As an athlete the farther you want to go the more you have to develop all aspects of your game. The physical piece can take you far but the great athletes know that their mental approach to their development, preparation, and mindset is what sets them apart. 

Steph could have said, “the pressure is off, no need to work during my time off because I’m injured,” but this wouldn't of fit in with his overarching goals to be one of the best basketball players of all time. So instead, he looked at all aspects of his game and he improved what he could improve during the time where he couldn’t compete in games. He would work on his balance where he would continuously do an airplane pose which was hip hinge on one leg strengthening his core and his ankles. Not just doing the rehab exercises, but mastering them. Steph would not only come back from injury, but he would come back to the game better after the injury than he was before the injury. 

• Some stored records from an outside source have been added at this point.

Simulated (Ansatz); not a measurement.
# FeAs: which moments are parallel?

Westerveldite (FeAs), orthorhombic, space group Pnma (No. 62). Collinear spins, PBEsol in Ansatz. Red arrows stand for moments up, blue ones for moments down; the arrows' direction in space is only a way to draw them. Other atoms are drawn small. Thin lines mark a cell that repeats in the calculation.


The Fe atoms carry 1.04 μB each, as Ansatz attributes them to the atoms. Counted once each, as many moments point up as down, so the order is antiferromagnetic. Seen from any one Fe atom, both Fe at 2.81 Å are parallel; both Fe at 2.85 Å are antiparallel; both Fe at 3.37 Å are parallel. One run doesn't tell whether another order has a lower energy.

An aspect that doesn't get talked about as much is the development he did with his mind. Steph is well documented in using visualization techniques and meditation. Something that he developed outside the basketball court to give him an edge. After missing 40 games, Steph came back the following season to set an NBA single season 3 point record. Some people thought his circus shots that he would make were crazy or were lucky. Steph knew it was something he developed by improving both his balance and his focus through his time off the court.

Visualization has been a technique used by many in sports as a tool to develop better neural pathways to a skill. You get the right mental representation in your head and then you repeat it over and over again. The best athletes can see the whole picture/video any time they close their eyes to think about it. 

They did a study on free throws where they set up three groups.

  • Group 1 would practice shooting free throws for an hour a day.
  • Group 2 would visualize shooting free throws with perfect technique for an hour a day.
  • Group 3 did nothing.

They set up a baseline and then retested 30 days later. 

  • Group 1 improved 24%.
  • Group 2 improved 23% without touching a basketball.
  • Group 3 didn't improve.

While we may be out of the water during this time there are still many ways to improve.

How to use visualization to better a skill?

Get a visual mental representation of the skill you want to do. Use videos/pictures of the technique you want.

  • Watch it or look at it enough times that you can visualize it with your eyes closed.
  • Visualize yourself doing the technique in the water. You can use different points of view. A swimmer’s perspective but also being able to see yourself doing it as if you were watching yourself swim from the pool deck.
  • Repeat it enough times to whenever you close your eyes, you can see yourself doing this technique.

Practicing visualization is a skill that takes time. Steph Curry had the time during his ankle injury and turned his adversity into an advantage. We can do the same.